Alinta Backs Revised Babcock & Brown Offer

Alinta, Australia's largest energy infrastructure firm, said it had recommended an improved offer from investment bank Babcock & Brown worth up to A$8.14 billion (US$6.74 billion), scuttling Macquarie Bank's rival bid.

Perth-based Alinta said in a statement that Babcock had raised its offer to A$16.06 per Alinta share, adding it was worth A$1.00 per share more than the initial board-endorsed proposal on March 30, taking into account the price increase in Babcock & Brown's fund securities.

Including potential tax credits on dividends to eligible shareholders of A$0.40 per share, Babcock's revised deal was valued at A$16.46 a share, Alinta said.

"The Babcock and Singapore Power Offer delivers outstanding shareholder value, choice for all shareholder groups and a high degree of completion certainty," Alinta Chairman John Akehurst said in a statement.

Under the revised deal, Alinta shareholders would be given the option of taking the maximum cash available or the maximum number of securities available, taking all preference shares, or taking a mixture of cash and scrip.

Alinta said Babcock's maximum cash option was subject to an overall cap of A$4.47 billion and the maximum scrip alternative to a cap of A$2.13 billion. The default cash-and-scrip option includes A$8.925 cash and scrip in three of Babcock infrastructure funds.

An initial A$7.4 billion offer from Babcock, which has teamed up with state-owned utility Singapore Power, had valued Alinta at around A$15 a share, including A$8.50 in cash, and shares in Babcock's infrastructure, power and wind funds,.

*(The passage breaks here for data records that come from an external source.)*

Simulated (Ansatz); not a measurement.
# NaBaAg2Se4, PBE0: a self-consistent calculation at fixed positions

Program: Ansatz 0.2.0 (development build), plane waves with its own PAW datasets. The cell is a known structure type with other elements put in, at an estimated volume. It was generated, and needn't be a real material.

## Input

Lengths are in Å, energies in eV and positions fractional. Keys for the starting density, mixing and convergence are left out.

Macquarie Bank on Monday raised its rival offer for Alinta to at least A$7.9 billion ($6.55 billion) which includes three alternative options including all-cash, all-scrip or a combination.

Both Macquarie and Babcock & Brown, Australia's two largest investment banks, plan to carve up Alinta and put its assets, which include five power stations, gas transmission pipelines and a lucrative asset management division, into their own infrastructure funds.